RUSSIA yesterday said it would push ahead with plans to deliver anti-aircraft weapons to the Syrian regime of President Bashar al-Assad, in what it said was an attempt to dissuade Western intervention in the country.
Moscow also attacked the EU’s decision to relax an embargo on arming Syrian rebels, saying it threatened attempts to organise peace talks between the two sides involved in the bloody civil war.
Sergei Ryabkov, Russia’s deputy foreign minister, said the shipment of an S-300 air defence system would reduce the effect of overseas interference in the troubled state.
“We think this delivery is a stabilising factor and that such steps in many ways restrain some hotheads,” he said. “[Relaxing the embargo] directly harms the prospects of convening an international conference.”
But Israel’s defence minister Moshe Yaalon hinted that his country could launch attacks if Russia ships the missiles: “I hope they will not leave, and if, God forbid, they reach Syria, we will know what to do.”
British foreign minister William Hague led the campaign to relax the European embargo in the hope of arming anti-government Syrian rebels who have endured heavy losses in recent months.

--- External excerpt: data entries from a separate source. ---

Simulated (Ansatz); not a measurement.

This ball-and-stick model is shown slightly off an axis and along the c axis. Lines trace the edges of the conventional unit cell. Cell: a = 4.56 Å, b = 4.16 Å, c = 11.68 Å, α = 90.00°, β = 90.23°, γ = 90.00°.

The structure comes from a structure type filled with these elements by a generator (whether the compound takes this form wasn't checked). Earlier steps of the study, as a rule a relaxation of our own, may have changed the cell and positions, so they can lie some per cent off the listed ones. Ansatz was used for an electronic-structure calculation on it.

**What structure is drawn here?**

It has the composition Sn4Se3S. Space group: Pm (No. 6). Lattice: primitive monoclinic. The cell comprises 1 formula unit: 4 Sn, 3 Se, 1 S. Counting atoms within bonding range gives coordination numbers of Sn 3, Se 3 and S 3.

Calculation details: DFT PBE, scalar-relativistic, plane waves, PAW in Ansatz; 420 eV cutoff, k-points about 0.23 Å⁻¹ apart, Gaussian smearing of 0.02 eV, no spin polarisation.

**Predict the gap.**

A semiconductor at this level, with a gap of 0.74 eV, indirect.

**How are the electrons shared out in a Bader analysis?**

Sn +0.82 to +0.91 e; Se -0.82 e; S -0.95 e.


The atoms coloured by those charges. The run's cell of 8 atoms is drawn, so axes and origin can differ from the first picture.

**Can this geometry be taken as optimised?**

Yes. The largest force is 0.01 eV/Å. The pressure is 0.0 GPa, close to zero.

But EU member states have agreed that they will not transport weapons to the Middle Eastern nation until August at the earliest, enabling the US and Russia to proceed with plans to hold talks on the country next month.
As many as 80,000 people are believed to have been killed in the conflict, which began more than two years ago and shows little sign of abating.
Foreign nations have become increasingly concerned in recent weeks after Hezbollah guerrillas from Lebanon began openly fighting alongside al-Assad’s forces. Diplomats fear the violence could soon spill over into neighbouring countries.